Every season, that player is Rigby Friedrich.
For pitchers who’ve pitched at least 100 games, Rigby Friedrich has the 9th most WhAT per inning pitched, a hair below Burke and Elvis and above Qais, Jolene, and PDP. They are 6th in Career Overhanded ERA, above Burke, Gabriel Griffiths, Jolene and Jaylen. 2 perfect games, including on Day 1 of their second ever season. No Underhanded, no defense. Just their laser focus towards being the best pitcher Wild High has ever seen.
How did they do it? Rigby achieved their dominance over the pitching leaderboards by just never missing a step. Over 2408 innings, Rigby Friedrich has posted an ERA of 2.74 over seasons 13 to 21, only posting an ERA above 3 when they spent a third of the season Underperforming and returned to the mound better than their previous season. Of their 262 games, 42 were shutouts. 2nd in Career Hits Allowed over 9 innings. 12th in career Strikeouts per 9 innings.
They did take a short siesta from pitching, sure. Doing what? Oh, just batting the 15th highest WHAT season on a regular Lineup, slotting neatly with peak Aldon, Don and Melon. It was a short but fruitful career, leaving them with 5th highest WhAT/PA with over 1k PAs. A true two way player.
Vote Rigby. They’re coming for you.
Eugenia Garbage
Throughout the roster chaos that gripped the Moist Talkers during the Expansion Era, one of the fixtures that didn’t budge until the Semi-Centennial was Eugenia Garbage. On the team’s Lineup since Season 1 (save for 15 minutes of being a Shoe Thief), Eugenia was a powerhouse from the very beginning, being one of the strongest hitters on the team in Season 3, the pinnacle of the team’s ability in Season 14, and capping off their incredible career with strong performances in Seasons 19 and 20.
The one word that can sum up Eugenia is consistency. Over their 23 seasons batting, Eugenia ranks 14th for career plate appearances, and has an outstanding 136 wRC+ / 134 OPS+, showing that not only did they play a lot, they played very well. In fact, Eugenia has never had a single season in which their OPS+ dropped below 100. In other words? They have always been better than the league average, reaching their absolute peak in Season 14.

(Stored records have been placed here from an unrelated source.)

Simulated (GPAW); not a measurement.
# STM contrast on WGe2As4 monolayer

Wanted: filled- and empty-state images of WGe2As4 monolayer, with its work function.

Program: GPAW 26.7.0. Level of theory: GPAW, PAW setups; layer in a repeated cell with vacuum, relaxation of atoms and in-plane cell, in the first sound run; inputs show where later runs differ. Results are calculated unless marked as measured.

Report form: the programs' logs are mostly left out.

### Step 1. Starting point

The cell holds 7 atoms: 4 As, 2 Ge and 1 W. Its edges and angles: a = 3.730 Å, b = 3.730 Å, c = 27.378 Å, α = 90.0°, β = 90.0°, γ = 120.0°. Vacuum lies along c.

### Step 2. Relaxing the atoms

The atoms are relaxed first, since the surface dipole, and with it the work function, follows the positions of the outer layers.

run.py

After picking up the High Pressure modification for the team, Eugenia began to soar from the leadoff position. Another counting stat in their favour is that of hits – Eugenia ranks 4th for all time, and given that the Talkers needed to have players on base to activate their mod, Eugenia set them up to succeed. Over Season 14, Eugenia achieved a ludicrous OPS+ of 236, with a combination of .376 OBP and .702 SLG.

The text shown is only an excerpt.